Strathclyde Pension Fund has approved £50m to be invested in the Pensions Infrastructure Platform and revealed the initiative is considering investments in solar energy.
Renewable energy investments have become popular with schemes looking for government-guaranteed income but recent political changes to subsidies have created uncertainty for institutional investors.
Renewable energy can be a compelling investment
In October the National Association of Pension Funds and the Pension Protection Fund, which launched the platform, they were in the midst of a manager search and were targeting ‘money in the ground’ by the end of 2013.
Details released by Strathclyde, one of the founding members of Pip, show the platform's equity fund will be managed by Dalmore Capital and will invest primarily in the secondary public-private partnerships in areas such as health, education and transport.
The fund might also invest in ‘Private Finance 2’ structures at the construction phase of healthcare, education or transport projects.
“Dalmore believes a number of interesting opportunities may emerge over the next couple of years to partner with high quality contractors and operators,” said a report to the committee by its executive director of financial services.
There is also an option to invest a small proportion in ungeared PPP or solar projects which can offer inflation linkage.
The NAPF has confirmed it is in final discussions with Dalmore Capital to act as the manager for the equity mandate of Pip.
“Pip is working towards a first close with its founding investors. Discussions are ongoing with regard to an investment management role for Dalmore Capital,” said chief executive Joanne Segars.
Strathclyde has agreed to invest £50m after an investment of £100,000 was made in June 2012 to fund the start up costs of the platform.

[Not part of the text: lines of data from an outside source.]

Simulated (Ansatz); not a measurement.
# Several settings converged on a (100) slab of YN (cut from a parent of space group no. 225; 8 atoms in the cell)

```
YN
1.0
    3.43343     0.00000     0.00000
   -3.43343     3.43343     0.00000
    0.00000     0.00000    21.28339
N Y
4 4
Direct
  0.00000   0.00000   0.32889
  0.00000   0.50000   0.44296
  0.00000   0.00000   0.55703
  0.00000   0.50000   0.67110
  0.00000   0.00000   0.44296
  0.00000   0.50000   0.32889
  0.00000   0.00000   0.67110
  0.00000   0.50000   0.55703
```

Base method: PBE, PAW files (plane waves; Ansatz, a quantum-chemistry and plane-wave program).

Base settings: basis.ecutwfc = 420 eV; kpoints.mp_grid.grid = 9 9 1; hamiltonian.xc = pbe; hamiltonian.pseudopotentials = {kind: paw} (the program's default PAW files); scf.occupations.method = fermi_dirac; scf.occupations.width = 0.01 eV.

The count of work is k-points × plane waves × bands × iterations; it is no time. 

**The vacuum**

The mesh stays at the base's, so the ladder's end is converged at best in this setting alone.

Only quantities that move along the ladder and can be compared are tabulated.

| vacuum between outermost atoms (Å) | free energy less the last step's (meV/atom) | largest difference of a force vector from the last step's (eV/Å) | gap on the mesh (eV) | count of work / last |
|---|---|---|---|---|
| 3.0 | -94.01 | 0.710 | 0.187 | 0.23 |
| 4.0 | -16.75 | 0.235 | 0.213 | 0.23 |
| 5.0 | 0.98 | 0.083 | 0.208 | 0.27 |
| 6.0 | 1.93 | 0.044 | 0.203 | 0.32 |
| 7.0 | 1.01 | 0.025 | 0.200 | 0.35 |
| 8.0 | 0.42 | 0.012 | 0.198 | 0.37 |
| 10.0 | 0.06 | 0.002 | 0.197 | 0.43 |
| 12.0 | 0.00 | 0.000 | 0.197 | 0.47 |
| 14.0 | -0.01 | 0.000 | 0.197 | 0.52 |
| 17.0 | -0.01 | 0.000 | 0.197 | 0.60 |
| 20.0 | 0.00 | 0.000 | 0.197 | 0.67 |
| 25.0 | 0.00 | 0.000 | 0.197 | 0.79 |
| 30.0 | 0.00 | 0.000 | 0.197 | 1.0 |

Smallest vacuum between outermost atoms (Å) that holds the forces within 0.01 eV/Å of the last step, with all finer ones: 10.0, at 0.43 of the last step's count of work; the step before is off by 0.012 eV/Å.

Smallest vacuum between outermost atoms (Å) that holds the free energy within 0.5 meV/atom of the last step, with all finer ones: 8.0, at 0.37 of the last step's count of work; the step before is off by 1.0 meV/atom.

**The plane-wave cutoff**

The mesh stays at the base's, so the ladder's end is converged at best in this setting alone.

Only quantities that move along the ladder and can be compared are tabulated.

The fund has a target return of RPI plus 4-5 per cent and "was projected to generate an acceptable level of return with high correlation with inflation over a 25-year period", according to a report from the fund approving the mandate.
Strathclyde and the NAPF declined to comment further on the structure of the investment.
Hans Holmen, senior consultant at Aon Hewitt said the appeal of infrastructure investments is that they are long-term assets which provide essential services to the community. "They are often in monopolistic positions and have the ability to generate stable cash flows," he said, adding this income is often linked to inflation.
There is continued support around Europe for renewable energy, he said. "Renewable energy can be a compelling investment but it all depends on the country, the technology and the nature of the support packages the government puts in place for these technologies," Holmen said.
Schemes are most interested in on-shore wind and solar as they become more cost competitive with fossil fuel technology. Whereas offshore wind is "quite an expensive technology, you have to spend a lot of money to build" them, he added.
Dalmore Capital could not be contacted for further comment.